High correlations spur interest in CCDS

Interest in using contingent credit default swaps (CCDS) as a speculative tool is being fuelled by high levels of cross-asset class correlations, according to some market participants.

As with a CDS, buyers of CCDS protection receive par value minus the recovery rate if the reference entity defaults. However, unlike a CDS, the notional of a CCDS is variable and contingent on the mark-to-market value of another derivatives contract – making it a good hedge against counterparty risk.

Counterparty risk management has long been the product’s primary role, with bank desks typically trading the product with other dealers or sophisticated investors, such as hedge funds. But in the past six months there has been heightened interest in using the product to take advantage of elevated correlations between asset classes, according to market participants.

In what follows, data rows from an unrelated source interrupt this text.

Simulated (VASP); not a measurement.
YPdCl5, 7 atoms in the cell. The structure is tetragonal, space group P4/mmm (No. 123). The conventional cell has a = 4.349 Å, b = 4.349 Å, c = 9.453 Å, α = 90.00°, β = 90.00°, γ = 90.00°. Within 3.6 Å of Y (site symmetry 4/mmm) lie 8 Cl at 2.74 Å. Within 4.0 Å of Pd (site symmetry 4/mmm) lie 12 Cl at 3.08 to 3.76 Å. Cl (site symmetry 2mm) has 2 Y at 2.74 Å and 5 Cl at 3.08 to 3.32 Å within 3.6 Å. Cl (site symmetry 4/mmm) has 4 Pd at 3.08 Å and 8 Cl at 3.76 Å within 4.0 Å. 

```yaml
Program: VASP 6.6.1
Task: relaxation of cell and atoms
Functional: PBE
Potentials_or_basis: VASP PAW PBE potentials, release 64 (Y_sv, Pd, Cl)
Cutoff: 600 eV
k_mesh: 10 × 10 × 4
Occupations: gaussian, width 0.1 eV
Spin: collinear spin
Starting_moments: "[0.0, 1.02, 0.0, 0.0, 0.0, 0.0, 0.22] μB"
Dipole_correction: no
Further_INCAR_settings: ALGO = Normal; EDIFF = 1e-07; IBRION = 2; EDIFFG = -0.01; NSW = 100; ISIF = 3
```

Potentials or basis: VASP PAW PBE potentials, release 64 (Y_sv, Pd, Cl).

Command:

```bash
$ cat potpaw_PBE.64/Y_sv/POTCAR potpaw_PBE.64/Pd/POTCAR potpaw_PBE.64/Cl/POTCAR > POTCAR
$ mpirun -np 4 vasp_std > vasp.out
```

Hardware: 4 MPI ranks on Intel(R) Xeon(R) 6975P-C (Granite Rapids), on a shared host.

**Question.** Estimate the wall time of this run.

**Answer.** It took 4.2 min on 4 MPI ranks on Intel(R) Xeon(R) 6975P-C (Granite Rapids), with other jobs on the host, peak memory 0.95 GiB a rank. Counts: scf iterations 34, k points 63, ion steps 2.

David Nardiello, a primary CCDS correlation trader at Citi in New York, said the product has received attention from a more diverse group of investors over the past six months. “We have seen interest in the product driven in part by the increasing correlations between risk assets. This phenomenon has caused investors to rethink traditional diversification principles. In this context, CCDS is being viewed as an option hedge against structural portfolio weaknesses.”

The product's cheerleaders are eager to goose up interest in trading CCDS among speculative players to help create a more liquid market in counterparty exposures. In the past, CCDS trades referencing automakers and oil prices, for example, have managed to catch the attention of a wider range of investors.

More recently, Citi analysts have suggested buying CCDSs on series 12 of the Markit North America CDX Investment Grade index, linked to a pay-fixed interest rate swap. Effectively, this comprises a bet that investment-grade corporate spreads will widen while interest rates also increase. While this could be achieved using plain vanilla CDSs and interest rate swaps, the use of CCDSs lowers the cost of taking this view, said Nardiello. “If you are concerned about the simultaneous threat of credit spreads widening and interest rates widening, this is definitely the product to express it with.”

In fact, if the proposed trade was not delta-hedged, investors would benefit from an increase in rates even if the CDX tightened, according to Citi.

Since the strategy was touted, the bank has received around 20 enquiries from investors that would not normally trade CCDSs, Nardiello said.

Talks by dealers aimed at bolstering the CCDS market by launching a standardised swap-deliverable version of the contract fizzled out last year amid market disruption. Swap-deliverable CCDSs allow protection buyers to receive the actual reference derivatives trade in the event of default, as opposed to a bond of the reference entity. Such contracts are more desirable for counterparty risk managers, as they eliminate the need to find an eligible reference obligation to hedge counterparty exposures using a CCDS.